When the Vatican’s doctrinal office moved two years ago to end a popular Catholic public ministry to homosexuals in the United States, it provoked a new round of discussion around the issue of silencing in the church.

“Silencing is just not an appropriate technique for the Catholic church,” said School Sister of Notre Dame Jeannine Gramick in a recent interview. “It’s embarrassing personally and it’s embarrassing to all of us who want to present a good image of the church to the public.”

In July 1999 the Vatican’s Congregation for the Doctrine of the Faith ordered Gramick and her partner in ministry, Salvatorian Fr. Robert Nugent, to cease their work with homosexuals. Communicating its directive through Gramick’s and Nugent’s respective superiors general in Rome, the Vatican further ordered the pair to remain silent on two points: the church’s teaching on homosexuality and the process that led to the Vatican’s ban on their ministry.

Since then, women religious in three different areas of the United States have organized three forums on silencing, the third to be held in Albuquerque, N.M., on May 18. The first was held Oct. 28 in New York; the second April 28 in Denver.

Gramick, who spoke at the first two, intends to address the Albuquerque session. Its sponsors are a local group of Franciscan Sisters of Rochester, Minn., the Center for Action and Contemplation, Call to Action of New Mexico, and Border-Women’s Group, El Paso, Texas.

The New York forum came about because Blauvelt, N.Y., Dominican Sr. Arlene Flaherty, the forum’s organizer, was preparing for a meeting of Dominican justice promoters when she read an article on Gramick’s silencing.

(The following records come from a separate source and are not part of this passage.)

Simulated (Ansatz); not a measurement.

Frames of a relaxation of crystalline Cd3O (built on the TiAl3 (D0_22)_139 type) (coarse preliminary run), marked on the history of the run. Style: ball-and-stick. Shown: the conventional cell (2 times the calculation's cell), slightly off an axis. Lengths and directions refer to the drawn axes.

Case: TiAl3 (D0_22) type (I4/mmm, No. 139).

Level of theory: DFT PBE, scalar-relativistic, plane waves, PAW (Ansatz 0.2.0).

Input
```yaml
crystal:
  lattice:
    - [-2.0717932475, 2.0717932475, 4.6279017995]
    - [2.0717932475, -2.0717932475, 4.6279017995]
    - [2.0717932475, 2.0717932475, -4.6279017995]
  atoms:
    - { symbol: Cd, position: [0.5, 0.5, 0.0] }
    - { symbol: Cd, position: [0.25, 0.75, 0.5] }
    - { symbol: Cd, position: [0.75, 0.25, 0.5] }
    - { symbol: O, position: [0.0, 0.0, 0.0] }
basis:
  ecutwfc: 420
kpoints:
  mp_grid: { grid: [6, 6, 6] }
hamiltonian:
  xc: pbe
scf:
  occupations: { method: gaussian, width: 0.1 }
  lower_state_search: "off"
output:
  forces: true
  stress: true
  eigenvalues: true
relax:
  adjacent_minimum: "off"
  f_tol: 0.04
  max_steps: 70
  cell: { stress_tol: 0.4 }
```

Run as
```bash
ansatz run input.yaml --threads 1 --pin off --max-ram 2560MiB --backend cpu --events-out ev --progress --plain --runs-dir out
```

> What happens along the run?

Flaherty said she was “horrified” that Gramick had been silenced for “embracing her right as a Catholic Christian to honor her conscience,” as well as by the lack of due process in the Vatican’s dealings with Gramick and Nugent, and particularly by the fact “that the church appeared to be using Gramick’s relationship with her religious congregation as a wedge” to discipline her.

Said Flaherty, “That made many of us, deeply committed to religious life and struggling to live it within the church, feel extremely vulnerable about the sacredness of our relationship to our religious communities in whose hands we make our vows.

“And we were deeply concerned, too,” she continued, “about the homophobia I feel is a subtext to all this, and the fact that (Gramick’s and Nugent’s) silencing was yet another message to our brothers and sisters who are gay and lesbian and bisexual that we are not honoring their God-given sexuality in our ministry.”

More than 90 men and women religious and laymen and women, straight and gay, attended the ritual and presentation in Union Theological Seminary chapel.

The forum issued a detailed public statement, “We Affirm, We Resist, We Insist” (published in NCR, Dec. 8).

Loretto Sr. Anna Koop, organizer of the Denver forum, held at the Iliff School of Theology, described the forum as “reasoned and gentle.” Loretto Sr. Elaine Prevallet told the 90-plus people present that “I speak as a reasonably well-informed person in the pew for whom faith is not a matter of accepting truths but rather an ongoing, open-ended process of deepening my own relationship to life.”

Prevallet added: “We’re faced with the age-old tension between priests and prophets among the people of God, of the ambivalence of the official status of religious communities and the larger question: How does the church discern the authenticity of its prophets?”

The first two forums answered that question ritually by opening with a representation of Christians who have been silenced. They included such historic luminaries as Galileo, Joan of Arc and Pierre Teilhard de Chardin.

“When teaching comes from a structure that is inherently exclusive,” Prevallet said, “and proposes to control the thinking of intelligent men and women, and holds both this exclusive structure and its pronouncements to be a matter of faith under the aegis of divine revelation, then the church does not lend itself to intelligent scrutiny.”

Gramick, in an interview before the Albuquerque meeting, told NCR that her own research into church teaching on freedom of expression shows that silencing is not considered “an appropriate technique” in dealing with controversial issues.

Her favored quotation is from the 1971 Synod of Bishops’ document Justice in the World, which declares, she said, that “the church recognizes everyone’s right to suitable freedom of expression, and this includes the right of everyone to be heard in a spirit of dialogue which preserves a legitimate diversity within the church.” Gramick said, “people question the reasonableness of the technique of silencing in this day and age.”

The titles of the three gatherings subtly pose the same question.

The New York session was “Speaking of Silence: A Forum.” Denver’s was called, “Silencing: the Conversation Continues.” And in Albuquerque it was “Silencing in the Catholic Church: Necessary or Counter-Productive?”